I basically always assumed that, in huge cities like NYC and London, because streets are a fixed resource, the only way to prevent severe congestion by cabs was by limiting the number of cabs available. In other words, that the natural economic supply-and-demand of cabs would be a number too large for the streets (or at least annoyingly large), thus the necessity of limiting them. But perhaps my assumption is wrong, and the limited number of NYC taxicab medallions has nothing to do with fear of taxi congestion.
Just think through your original proposition: "too many" taxis hit the streets thus making the job not pay a living wage, the natural consequence of this would be many people giving up driving taxis for precisely this reason. Now there are less taxis, and thus the price increases. Continue this cycling and eventually you reach equilibrium -- that's precisely how it works. Notice we don't need a limit on plumbers to make sure they make a living wage.

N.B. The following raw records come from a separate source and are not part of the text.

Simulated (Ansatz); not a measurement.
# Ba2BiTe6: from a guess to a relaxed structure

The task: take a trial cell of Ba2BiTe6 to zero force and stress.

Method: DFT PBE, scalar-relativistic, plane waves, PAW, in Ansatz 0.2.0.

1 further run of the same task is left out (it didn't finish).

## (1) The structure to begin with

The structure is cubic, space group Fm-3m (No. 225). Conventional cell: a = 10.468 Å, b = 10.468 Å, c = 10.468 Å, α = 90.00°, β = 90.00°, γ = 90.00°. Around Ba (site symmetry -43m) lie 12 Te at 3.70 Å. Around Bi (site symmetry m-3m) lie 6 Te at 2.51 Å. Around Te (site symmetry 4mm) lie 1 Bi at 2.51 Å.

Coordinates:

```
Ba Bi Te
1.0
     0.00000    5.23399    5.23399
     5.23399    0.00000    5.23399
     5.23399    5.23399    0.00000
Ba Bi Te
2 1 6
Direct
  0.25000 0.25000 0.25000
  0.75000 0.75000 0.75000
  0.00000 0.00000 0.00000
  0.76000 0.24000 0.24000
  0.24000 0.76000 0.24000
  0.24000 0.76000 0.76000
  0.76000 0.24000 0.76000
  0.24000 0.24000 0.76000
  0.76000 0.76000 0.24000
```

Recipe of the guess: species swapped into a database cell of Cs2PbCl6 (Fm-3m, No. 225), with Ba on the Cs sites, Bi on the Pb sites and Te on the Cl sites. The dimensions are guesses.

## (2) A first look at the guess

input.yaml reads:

I think the idea was more: "too many" taxis hit the streets, and while they make a living wage, traffic doesn't move. In fact, as a taxi driver, with a time-based meter, traffic congestion may not decrease wages at all. Given the density of Manhattan, it wouldn't surprise me if there was more demand for taxis than the road system could support (I'm not saying that's true, I don't have the data, just that it's a third factor besides supply and demand).
> as a taxi driver, with a time-based meter, traffic congestion may not decrease wages at all.
Um, no. The initial value on the meter is set in such a way that cabbies make more money from picking up lots of fares that from picking up one and getting it hopelessly stuck in traffic.
Incidentally, private jitneys (where legal or tolerated) evolved a different rate system that's even better for consumers - the "rate card". Instead of a big, expensive, complicated piece of machinery, there's a map of the city divided into "zones" and a flat rate to travel within one "zone" or to cross X number of zones. The map might be printed on a sticker on the door (so you see it before you enter the cab) or on a playing card or business card the driver displays or hands you.
As a passenger, you then know the cabbie has no incentive at all to waste time in traffic and you know what the fare will be at the time you get in.
Regulators don't like that system because they can't reliably tax unmetered trips.
good point, I wasn't aware that congestion might be a problem. But there must be a better way than the medallion system. how about a toll at peak times?